The Troubling Misuse Of ‘Inner Beauty’ For Those With Non-Standard Attractiveness

Remember that (horrible) movie “Shallow Hal” from 2001? It’s the one where Jack Black is this incredibly vapid asshole (Hal) who refuses to pursue any woman who’s not tall, thin and pretty in that Victoria’s Secret way? Then he gets a curse put on him so he can only see people’s “inner beauty,” which leads him to believe that women who are overweight or have crooked teeth look like the average supermodel. He winds up meeting Gwyneth Paltrow’s character Rosemary who looks like Paltrow in his eyes, but in “actuality,” is very overweight. Because of the curse, he gives her a chance and falls for her, then gets freaked out when he realizes she’s fat, then figures out he loves her and they end up together and Jason Alexander has a tail.

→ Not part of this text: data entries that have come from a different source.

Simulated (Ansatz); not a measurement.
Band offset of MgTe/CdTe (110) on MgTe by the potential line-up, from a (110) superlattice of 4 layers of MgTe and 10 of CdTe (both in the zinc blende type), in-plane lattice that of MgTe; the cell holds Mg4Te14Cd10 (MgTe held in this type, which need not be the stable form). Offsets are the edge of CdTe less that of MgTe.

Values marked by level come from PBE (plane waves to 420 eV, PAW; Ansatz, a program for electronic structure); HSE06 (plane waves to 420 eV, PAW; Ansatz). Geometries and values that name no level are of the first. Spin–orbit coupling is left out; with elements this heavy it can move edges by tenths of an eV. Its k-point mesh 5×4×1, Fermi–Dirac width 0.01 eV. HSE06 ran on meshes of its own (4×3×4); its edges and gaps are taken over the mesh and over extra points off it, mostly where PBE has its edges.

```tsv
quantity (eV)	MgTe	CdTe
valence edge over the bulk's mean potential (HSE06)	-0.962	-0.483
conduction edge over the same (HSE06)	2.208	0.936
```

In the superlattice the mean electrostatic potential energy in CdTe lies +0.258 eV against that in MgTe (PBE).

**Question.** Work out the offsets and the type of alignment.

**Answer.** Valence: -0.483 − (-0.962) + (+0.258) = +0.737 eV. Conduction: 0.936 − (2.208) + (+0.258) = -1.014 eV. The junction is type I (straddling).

So what that he treated her like shit? He learned a lesson! Redemption! He’s so totally not an asshole now! Revelations are the best!


The whole focus of the film is supposed to be the importance of “inner beauty,” but in actuality, it just projects a single message: If you are overweight or have non-straight teeth or are somehow not standardly beautiful, then you better have an exquisite personality because no fish are gonna bite otherwise. Basically, if you are fat, men will only fall in love with you if they’re under a fucking curse.

Obviously, women have been told to look, dress, act and exist in particular ways according to societal standards. One of those standards, despite varying throughout history, has been the “ideal body.” Hundreds of years ago, this ideal was considerably plumper than it is these days, as weighing more was a sign of good health and a wealthier class. Last century, this fluctuated considerably, from idealizing a straight shape in the 1920s to desiring wider, “childbearing hips” in the 50s to Twiggy to supermodels to whatever we recognize as beautiful these days. But regardless of its exact properties, there has always been an ideal.

The problem with having any kind of “ideal body” is obvious: women will feel the need to change accordingly. Many will not change simply because they want healthy lifestyles or because it will positively affect certain aspects of their systems; they’ll be changing because looking a certain way is seen as superior to looking another. Regardless of whether or not they’re already healthy, many women alter their appearances to fit into this ideal–but we all already know that.

Beauty ideals are changing once again, but in a new way: all sorts of different body types, rather than one ideal, are being seen as beautiful. This is fantastic, but with it also arrives a new kind of obnoxious behavior.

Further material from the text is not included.